Some may think being a junker type that I buy very little. Supply wise, that is true! However in order to mount, tweak or build anything, tools and a work area are an absolute MUST.
So what do you do if you need tools, but you don’t know what to get? And how much work area does one REALLY need?
Here is my own no frills must have list…
If you could only afford ONE tool, this would be the one I’d say to splurge on. I have a Makita which I adore. It’s smaller scale and fits a woman’s hand like a glove. I also have a larger Panasonic which really has great power, but I find the Makita just as good. Here’s my guide… if you need two hands to hold something up, try and find something a little lighter weight yet is still a quality choice.
Cordless drills come two ways… with or without a chuck. I recommend to get a 2 pack so you have one of each. They are cheaper this way, as well as you’ll have one set up to predrill holes and the other to do the building with. MUCH quicker than changing out the bits constantly.

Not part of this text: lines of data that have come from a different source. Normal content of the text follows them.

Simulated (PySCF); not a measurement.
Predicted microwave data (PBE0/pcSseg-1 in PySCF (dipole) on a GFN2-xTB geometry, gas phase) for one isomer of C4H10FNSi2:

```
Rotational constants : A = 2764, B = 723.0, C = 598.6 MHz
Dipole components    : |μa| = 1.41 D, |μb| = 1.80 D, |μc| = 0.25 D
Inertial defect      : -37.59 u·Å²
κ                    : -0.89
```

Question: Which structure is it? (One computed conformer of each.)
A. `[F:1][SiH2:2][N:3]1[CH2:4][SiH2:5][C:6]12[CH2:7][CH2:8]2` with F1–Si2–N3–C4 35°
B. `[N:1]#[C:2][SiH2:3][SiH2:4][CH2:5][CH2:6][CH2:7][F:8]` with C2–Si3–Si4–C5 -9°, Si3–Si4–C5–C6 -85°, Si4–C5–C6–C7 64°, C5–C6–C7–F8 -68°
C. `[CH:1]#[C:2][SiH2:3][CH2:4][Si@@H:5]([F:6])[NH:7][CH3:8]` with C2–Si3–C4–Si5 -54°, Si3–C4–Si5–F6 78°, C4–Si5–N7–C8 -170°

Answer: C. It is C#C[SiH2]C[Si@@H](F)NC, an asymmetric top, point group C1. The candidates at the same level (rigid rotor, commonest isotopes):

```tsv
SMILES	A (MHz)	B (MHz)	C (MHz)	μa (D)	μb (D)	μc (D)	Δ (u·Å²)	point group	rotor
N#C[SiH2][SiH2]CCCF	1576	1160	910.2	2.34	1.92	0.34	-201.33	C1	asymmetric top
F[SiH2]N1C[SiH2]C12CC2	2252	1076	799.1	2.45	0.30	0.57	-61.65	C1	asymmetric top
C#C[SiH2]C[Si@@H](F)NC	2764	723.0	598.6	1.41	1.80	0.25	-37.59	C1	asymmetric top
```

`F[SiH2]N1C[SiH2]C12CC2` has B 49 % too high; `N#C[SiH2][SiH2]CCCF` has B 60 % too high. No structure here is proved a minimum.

* a chuck requires a twisting motion to replace the bits – offers more options such as speed options and strength
* a non chuck has you changing out bits effortlessly – easier to use, not quite as powerful
Portable Cordless drill tool kit
I adore my Makita cordless drill bit kit. What I love about it is the fact that you don’t have to go digging around for what you need. It’s like a purse of sorts. Everything is intact and promise me, you won’t need much more for the average build than what’s in this kit.
The screwdriver bits come in different lengths, which is handy, but I admit to grabbing the long ones first. So if you find a kit with just the long, you won’t miss the short.
Compound miter saw
If you only could have one saw, this would be the one. I love the fact that the saw sits on the table for stability vs holding a saw in mid air, having to balance the weight and the cut. A table top miter saw is the safest way to go, or at least to start with.
Hand held palm sander
There are two types you can choose from… the clamp on variety or the orbital (velcro type). I like both for different reasons. I find the orbital easier to change but like the motion of the clamp on better. I like having both on hand.
Toolbox for just screws
Before I whipped up this toolbox especially for holding screws, I use to lug boxes around with me. The boxes contained bags of screws. It was rather messy to weed through. This is better. I can see at a glance which screws I’m running short on in order to restock too. I use this kit for my most commonly used screws I can’t live without. (prefer the drywall variety, even for wood)
You need a place to work. I do most of my work in an overstuffed single car garage. It isn’t ideal by a LONG shot! But what I do to compensate for that is work outside whenever the weather allows. I actually prefer outdoors anyway.
The trick to making working outdoors is to have a portable table of some sort. I found this beauty at a thrift store for $10! But two sawhorses and a few planks will do the same thing. Just create a workspace you’re comfortable working in and your’e ready to roll.
And here’s my good ‘ol single car garage. It is nothing fancy. I have two Costco tables lined up on one side and the junk is all on the other. I did replace the garage doors with ones having windows and insulation, and also installed a baseboard heater and additional lighting. I do my cutting in the garage, but pull the builds outside when possible. Outdoors is dust free, and the lighting’s a whole lot better for photography.
My dream is to build a buliding section onto the back of the house with LOTS of tall windows, or just a separate barn styled shed out back. We shall see!
Good hearing protection
Don’t scrimp too much here, mine are around $45 and find them AMAZING. Cheaper doesn’t cut the sound nearly as well.
Other good basic tools / things to have:
Hammers. (I like having a few on hand because I keep losing them)
Jigsaw. (free hand cuts)
Tablesaw. (long straight cuts for big stuff)
Good eye protection – purchase more than one. It’s a pain looking through hazy glasses… they get scratched and cloudy with time.
A decent dust mask – you get what you pay for here. Better ones offer more protection and a better fit.
Good hand protection – when I work with reclaimed wood, I wear those rubber dipped gloves.
Clamps – holds wood in place.
Worktables – I use fold up Costco ones inside the garage.
Workmate – portable / collapsible worktable that is geared for easy clamping.
Wear tighter fitting clothing.
Tie long hair back.
Get help if you don’t know how to use a tool.
Practice before doing the actual work.
Work outside when you can – less dust to breathe in.
If you don’t know which brands of tools to get, I suggest to borrow from a friend to get a feel for what you might like. Or go into a store and hold what you desire to have. Make sure it’s comfortable in your hands and it offers all the options you’re after.
For those that have followed my blog for a LONG time, you may also remember the Creating Your Own Workshop (with Miss Mustard Seed) I did many moons ago on this topic. Lots of good tips in that thread.
Tool collecting takes time. Purchase as you need, and in no time you’ll have a workshop anyone would be jealous of.
Which tools are on your own wish list?